This year human rights advocates are harnessing the political crisis in Ivory Coast, the world’s largest cocoa producer, to add momentum to an ongoing campaign to force the world’s chocolate makers to improve their labor practices.

Supporters of the internationally recognized winner of Ivory Coast’s election also have pushed for a cocoa ban in an effort to financially strangle incumbent leader Laurent Gbagbo, who the U.N. says lost the November election.

“It’s clear that the taxes that come from cocoa go directly to keeping Gbagbo in power. That’s why we called for an export ban and it seems to be working,” said Patrick Achi, spokesman for internationally recognized winner Alassane Ouattara, who is now trying to run the country from a hotel.

Years of campaigning by “fair trade” consumers already have forced chocolate makers to sign onto to agreements to help clean up the cocoa supply chain. But little has changed in the decade since the U.S. Congress passed the Harkin-Engel Protocol to introduce a “no child slavery” label for chocolate marketed in the United States.

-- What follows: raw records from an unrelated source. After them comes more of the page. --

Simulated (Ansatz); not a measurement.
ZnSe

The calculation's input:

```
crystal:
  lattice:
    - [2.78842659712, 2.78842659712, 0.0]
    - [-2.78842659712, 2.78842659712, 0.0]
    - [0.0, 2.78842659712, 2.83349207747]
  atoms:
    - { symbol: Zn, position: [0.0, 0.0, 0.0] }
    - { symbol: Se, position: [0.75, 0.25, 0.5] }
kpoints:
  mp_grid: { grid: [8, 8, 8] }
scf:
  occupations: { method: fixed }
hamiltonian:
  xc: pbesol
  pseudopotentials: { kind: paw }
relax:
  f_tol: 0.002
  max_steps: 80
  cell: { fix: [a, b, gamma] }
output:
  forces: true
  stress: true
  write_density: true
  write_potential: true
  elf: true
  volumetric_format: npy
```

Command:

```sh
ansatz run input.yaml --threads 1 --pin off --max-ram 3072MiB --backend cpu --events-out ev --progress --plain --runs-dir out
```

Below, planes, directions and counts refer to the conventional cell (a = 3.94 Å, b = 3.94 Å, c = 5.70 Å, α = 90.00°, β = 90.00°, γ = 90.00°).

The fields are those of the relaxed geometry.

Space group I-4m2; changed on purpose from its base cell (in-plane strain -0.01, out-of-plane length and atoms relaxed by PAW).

Some 1.8 million children aged 5 to 17 years work on cocoa farms in Ivory Coast and Ghana, according to the fourth annual report produced by Tulane University under contract to the U.S. Department of Labor to monitor progress in the protocol.

The report says 40 percent of the 820,000 children working in cocoa in Ivory Coast are not enrolled in school, and only about 5 percent of the Ivorian children are paid for their work.

“These companies are getting incredible profits while often the farmers are getting really pennies,” said Emira Woods, co-director of Foreign Policy in Focus at the Institute for Policy Studies, a Washington-based think tank.

Campaigns recently have begun targeting The Hershey Company because it is the only major chocolate producer in the world that hasn’t made a commitment to use certified cocoa, activists say. Hershey’s, though, says it is working to improve lives in local communities.

“Our focus is on-the-ground programs that promote sustainable livelihoods in West Africa,” said Hershey’s spokesman Kirk Saville. “Hershey’s support for cocoa communities goes back more than 50 years. We have helped to develop more productive agriculture practices, to build educational and community resources and to eliminate exploitative labor practices.”

But the Tulane University report on child labor in cocoa farms in Ivory Coast and Ghana found chocolate makers have reached less than 4 percent of cocoa-growing communities in Ivory Coast and less than 14 percent of communities in Ghana.

“The industry has invested far more in programs in Ghana, where the worst abuses are not quite as prevalent as in the Ivory Coast,” said Timothy Newman, campaigns director of the Washington D.C.-based International Labor Rights Forum.

Newman also said children from the neighboring countries of Mali and Burkina Faso also continue to be trafficked to Ivorian farms, where 40 percent of the world’s cocoa is produced.

Ivorian government statistics indicate that more than 37,000 children are forced to work, according to the U.N. International Labor Organization’s Alexandre Soho, senior program officer for Africa on the elimination of child labor.

The industry says it has spent more than $75 million to support implementation of a cocoa certification system. However, the Tulane study found partners on the ground received only $5.5 million between 2001 and 2009, and that those working in Ivory Coast received only $1.2 million from the industry.

Activists argue that the answer is simple: pay farmers more and they will be able to afford to send their kids to school instead of to work. Most children are put to work on small family plots, often wielding dangerous tools like machetes and using hazardous substances such as insecticides.

But critics say that a chocolate boycott only hurts the farmers and their families, who are trying to make a living even if the wages are not “fair trade” ones.

“The essential problem from the very beginning, was that the large chocolate companies were hiding behind the Harkin-Engel Protocol which is an entirely voluntary agreement with no enforcement mechanism. As a result, they have been able to continually drag their feet in taking responsibility for labor rights abuses in their own cocoa supply chains,” Newman said.

“Many of the initiatives developed under this process have never addressed the critical underlying issues that lead to egregious labor rights abuses like the low prices paid to cocoa farmers for their beans and the lack of negotiating power that small-scale farmers have in the global chocolate supply chain. Problems like these continue to fuel abuse.”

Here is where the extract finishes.